Strong Sales at Showtime
By Carole Sloan -- Home Textiles Today, 12/18/2006 12:00:00 AM
High Point, N.C. — —
High Point, N.C. — Decorative fabric retailers and jobbers provided the sales push for exhibitors at Showtime here earlier this month.
The show is largely appointment-only with few drop-ins. While many exhibitors concurred on an apparent decline in general traffic, most reported a full slate of appointments. What is impacting Showtime in terms of attendance, some believe, is the increasing number of home textiles suppliers and furniture manufacturers shopping for fabrics in China as well as India and Turkey.
And while Showtime typically is predominantly a sample request event, more exhibitors reported writing orders.
“It was unbelievable,” exclaimed Mike Shelton, president of Valdese. “We had very high expectations for both lines — the debut of the Wesley Mancini by Valdese Weavers line as well as the Valdese line. By any measure we exceeded our expectations in both.”
For Michael Day, vp of Textile Fabric Associates, “We had solid appointments, great response and tremendous orders from fabric retailers.”
“It certainly was less well attended,” was the view of Jack Cobb, president of Westgate by adf. “The smaller fabric retailers were not there in the numbers as they had been in the past. But overall, we were busy.”
Noting that Showtime as well as the decorative fabric business “is different and evolving” from its past, Jim Richman, ceo of Richloom observed, “We wrote a surprising amount of business.”
The key difference now for decorative fabrics, he contends, “is that business is done year-round. We saw many of our big customers before Showtime — and many in China.”
“We saw all the major jobbers and had very positive reactions — it was great,” said Jason Carr, president of Softline Home Fashions. The company expanded its show space in the temporary area of the Suites at Market Square to 1,200 square feet and set up two focus presentations — a black and white vignette and one with a romantic theme.
The result, he noted, was the Best Booth Award presented by Merchandise Mart Properties, Inc., the owner of Market Square and the Suites. “As always we had about our usual 110 appointments, and the reception to the line was extremely good,” said John Lenox, president of Circa 1801/Doblin. Noting that “October was a terrible market” (the High Point Furniture Market) bested only by the 2005 October market, Lenox believes that the April furniture market is the key one, and therefore will influence the way fabrics are bought.
For Roger Gilmartin, ceo of Covington New York, “We wrote more business but there was more sample ordering. It was hard to get a feel as to how people feel about 2007. I don't think anyone knows.”
“There wasn't a lot of traffic but our scheduled appointments held,” Mark Aizawa, president of Chris Stone noted. He feels “there is a discernible difference between the June and December markets in terms of buyer interest and attendance. “We've got lots of follow up appointments.”

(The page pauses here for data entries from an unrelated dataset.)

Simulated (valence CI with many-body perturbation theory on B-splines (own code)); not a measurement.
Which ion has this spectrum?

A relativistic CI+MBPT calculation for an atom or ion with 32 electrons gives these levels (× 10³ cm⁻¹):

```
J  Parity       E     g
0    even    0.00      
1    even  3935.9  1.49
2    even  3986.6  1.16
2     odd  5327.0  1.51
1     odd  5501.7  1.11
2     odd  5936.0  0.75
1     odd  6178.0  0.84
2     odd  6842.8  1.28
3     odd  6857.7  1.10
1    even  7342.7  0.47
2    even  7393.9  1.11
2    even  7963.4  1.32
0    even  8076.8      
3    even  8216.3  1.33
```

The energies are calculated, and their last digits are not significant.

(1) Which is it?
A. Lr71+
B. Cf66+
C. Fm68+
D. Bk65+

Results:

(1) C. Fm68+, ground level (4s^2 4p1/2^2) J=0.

For Tom Finneran, president of American Century Home Fabrics, “Showtime went pretty well. We saw quite a few retailers, but they're having hard time. They're not buying in depth.”
For Craftex, which set its Antique Roadshow licensed collection in a separate show space, “Showtime was actually good. We had the highest number of appointments we ever had, and surprisingly more from California and Texas.”